Innovations that Repurpose Plastic and Glass Waste

Dean Simms-Elias
3 min readMar 7, 2017

People are realizing that filling a landfill with plastic, metal and glass waste indefinitely is unsustainable. In the past decade or two Countries, Cities and households have been shifting their behaviors to divert waste away from a long life of deterioration, and towards useful secondary purposes. The recycling systems across the U.S. collect these materials to repurpose plastic, glass and aluminum containers, rather than have them sit in a landfill and leach harmful chemicals into the ground.

Although the economics of reintroducing those materials back into supply chains has yet to reach an ideal scheme, we’ve realized that reusing materials beyond their short useful life is common sense. Grocery store collection machines and home pick-ups of recyclables have done a decent job at redirecting these materials back into supply chains to maintain their value and reduce the demand for further resource extraction.

This method of repurposing or “upcycling” materials to be used for another purpose has been around practically forever. For some reason our modern industrial systems don’t efficiently utilize the complete life-cycle of repurposed materials. Instead we throw them and allow them to take decades to deteriorate in the landfill while we harvest more resources from the Earth. Well thanks to human ingenuity people have invented devices to more quickly repurpose everyday beverage containers into reusable materials.

Here are two ingenious devices that are enabling people to divert plastic and glass bottles into a new useful material.

This simple device enables people to strip plastic bottles down to a plastic string. I’m sure with some creativity we in the U.S. could come up with a variety of applications for the string. But in third world countries or other struggling or impoverish regions I could imagine a durable binding material being very useful. In areas like India where there is tremendous plastic pollution this simply assembled device would be a welcomed tool. People could collect plastic bottles from their streets and waterways and convert them into binding string that can be used for a number of uses. This social innovation would solve multiple problems, removing plastic bottles from the environment, and producing free — and probably abundant — plastic string that can be used for a wide variety of applications. We should be producing more of these devices and distributing them as a component of humanitarian aide in areas with immense plastic pollution. These simple metal tools would empower people by equipping them with a device that encourages them to clean up plastic pollution while they gain a useful ream of binding.
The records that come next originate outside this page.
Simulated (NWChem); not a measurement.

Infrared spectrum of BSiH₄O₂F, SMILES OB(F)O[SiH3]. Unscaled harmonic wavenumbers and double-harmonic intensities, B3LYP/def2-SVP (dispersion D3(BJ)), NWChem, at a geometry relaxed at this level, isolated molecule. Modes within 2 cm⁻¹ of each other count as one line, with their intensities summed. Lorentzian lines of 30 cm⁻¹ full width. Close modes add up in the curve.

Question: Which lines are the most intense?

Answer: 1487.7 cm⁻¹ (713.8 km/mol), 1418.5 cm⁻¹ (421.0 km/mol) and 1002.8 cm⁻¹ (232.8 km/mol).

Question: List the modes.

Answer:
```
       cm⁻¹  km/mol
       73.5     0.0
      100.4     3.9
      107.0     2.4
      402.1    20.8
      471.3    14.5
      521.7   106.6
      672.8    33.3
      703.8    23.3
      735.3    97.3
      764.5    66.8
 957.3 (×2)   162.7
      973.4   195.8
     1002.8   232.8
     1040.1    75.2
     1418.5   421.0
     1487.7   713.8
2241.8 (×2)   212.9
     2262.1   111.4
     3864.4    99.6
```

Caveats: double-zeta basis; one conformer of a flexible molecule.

This more industrial device is much more than a simple tool. This device eats glass bottles and turns them into sand. That’s right. Now I’m not sure the comfort factor of this glass sourced sand and how comparable it is to regular beach sand. But regardless sand has a lot of uses. Sand is in very high demand in the construction industry where its used in various building materials like cement and plaster. If we were able to design a centralized collection system that transported the crushed bottles to these massive glass converters we could then have that cheap glass-sand sold cheaply to the construction manufacturing industry. Not only would it be a great way to reduce glass waste, but allow for cheaper building products. Or these devices could be distributed to areas where there is a high volume of glass consumption, say near a downtown area or strip of bars that go through a tremendous amount of glass bottles whether they be Corona, Bud Light or anything else. We just have to design smart, closed-loop systems to harvest and repurpose these discarded resources.

We have the sustainable solutions that can not only remedy pollution problems, but retain its value. These integrated solutions should be studied, promoted, invested in and deployed wherever possible across the globe. Deploying these innovations can make an enormous impact on the health and living standards of people in polluted and impoverished areas giving them a reason to clean up plastic and glass, while providing them useful materials afterward. The innovations are here, we just need to amplify and deploy these solutions.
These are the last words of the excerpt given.